We describe two stages of the experiment in this section. The first stage involves training an architecture decoder and architecture simulator network and selecting an appropriate compression ratio of architecture-embedding. The second stage involves applying the result of first stage to discover novel neural architectures for image classification on CIFAR-10 (Krizhevsky and Hinton, 2009) by using NASES.

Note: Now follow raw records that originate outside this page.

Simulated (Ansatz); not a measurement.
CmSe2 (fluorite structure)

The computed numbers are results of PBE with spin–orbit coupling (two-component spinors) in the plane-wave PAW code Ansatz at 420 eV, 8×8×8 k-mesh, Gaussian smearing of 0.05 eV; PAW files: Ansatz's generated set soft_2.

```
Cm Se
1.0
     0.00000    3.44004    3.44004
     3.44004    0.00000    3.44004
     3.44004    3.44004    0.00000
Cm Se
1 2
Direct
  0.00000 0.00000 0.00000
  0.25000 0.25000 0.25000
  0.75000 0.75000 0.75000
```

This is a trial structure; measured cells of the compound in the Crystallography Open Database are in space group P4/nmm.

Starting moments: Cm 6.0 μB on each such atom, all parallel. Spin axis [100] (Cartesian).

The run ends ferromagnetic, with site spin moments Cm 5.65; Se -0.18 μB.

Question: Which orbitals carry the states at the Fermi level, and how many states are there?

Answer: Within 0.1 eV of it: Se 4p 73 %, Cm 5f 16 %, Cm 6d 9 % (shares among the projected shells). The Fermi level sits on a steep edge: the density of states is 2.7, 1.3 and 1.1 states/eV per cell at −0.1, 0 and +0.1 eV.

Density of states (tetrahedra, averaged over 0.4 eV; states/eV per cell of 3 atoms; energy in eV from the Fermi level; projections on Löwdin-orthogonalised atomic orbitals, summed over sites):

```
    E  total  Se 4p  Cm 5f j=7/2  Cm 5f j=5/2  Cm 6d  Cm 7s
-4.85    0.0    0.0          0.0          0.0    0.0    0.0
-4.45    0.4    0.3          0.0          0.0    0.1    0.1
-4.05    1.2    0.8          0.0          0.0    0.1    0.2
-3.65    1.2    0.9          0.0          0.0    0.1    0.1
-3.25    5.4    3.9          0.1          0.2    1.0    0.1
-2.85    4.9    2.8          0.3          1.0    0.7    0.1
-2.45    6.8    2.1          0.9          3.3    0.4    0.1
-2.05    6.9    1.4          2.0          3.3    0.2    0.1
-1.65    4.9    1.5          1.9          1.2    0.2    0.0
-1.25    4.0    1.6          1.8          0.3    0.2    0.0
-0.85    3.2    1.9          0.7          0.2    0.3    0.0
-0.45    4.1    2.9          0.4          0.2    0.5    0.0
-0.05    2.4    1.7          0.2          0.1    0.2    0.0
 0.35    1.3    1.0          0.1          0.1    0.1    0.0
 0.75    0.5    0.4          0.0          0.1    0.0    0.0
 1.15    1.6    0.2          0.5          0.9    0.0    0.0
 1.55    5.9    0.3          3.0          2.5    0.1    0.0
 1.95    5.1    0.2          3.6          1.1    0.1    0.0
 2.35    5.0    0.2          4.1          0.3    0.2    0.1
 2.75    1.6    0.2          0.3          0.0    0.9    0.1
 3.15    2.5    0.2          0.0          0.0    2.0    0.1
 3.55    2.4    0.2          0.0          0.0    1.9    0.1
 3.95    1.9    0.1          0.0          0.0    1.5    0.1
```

4.1 First Stage: Pretraining Architecture Decoder and Simulator Network
In the first stage of NASES experiment, our goal was to map origin architecture to architecture-embedding. We assembled the architecture simulator and decoder in an autoencoder network and trained this autoencoder network instead of training the simulator and decoder. To mimic the origin architecture space, we sampled 300000 as a training set data from uniform distribution and sampled 100000 as the testing set data. In this case, we sampled uniform distribution at the interval [0, 30].
4.1.2 Training Details
The optimization of the autoencoder network was achieved by using an Adam (Kingma and Ba, 2015) optimizer with a learning rate of 0.00001. During the training of the autoencoder network, the learning schedule is increased the batch size instead of decaying the learning rate (Smith et al., 2018) and saved weights with the lowest test loss during testing. In the network architecture, the policy gradient methods update the probability distribution of actions so that the controller’s actions with high expected reward exhibit a high probability for an observed state. Therefore, the activation function is a sigmoid function used in the middle layer hidden of the autoencoder network, and it leads the distribution of hidden output to Bernoulli distribution, suitable for computing the policy gradient to update the controller network. Other details regarding the experimental procedures are as follows: Three fully connected layers with the number units of 1000, 500, and 100 were used for the simulator and decoder networks; the first layer exhibited the ReLu activation function, and the second and third layers exhibited the tanh activation function. The architecture decoder network exhibited the same neural architecture and hyperparameters setting as the architecture simulator network. The loss function used a least square error.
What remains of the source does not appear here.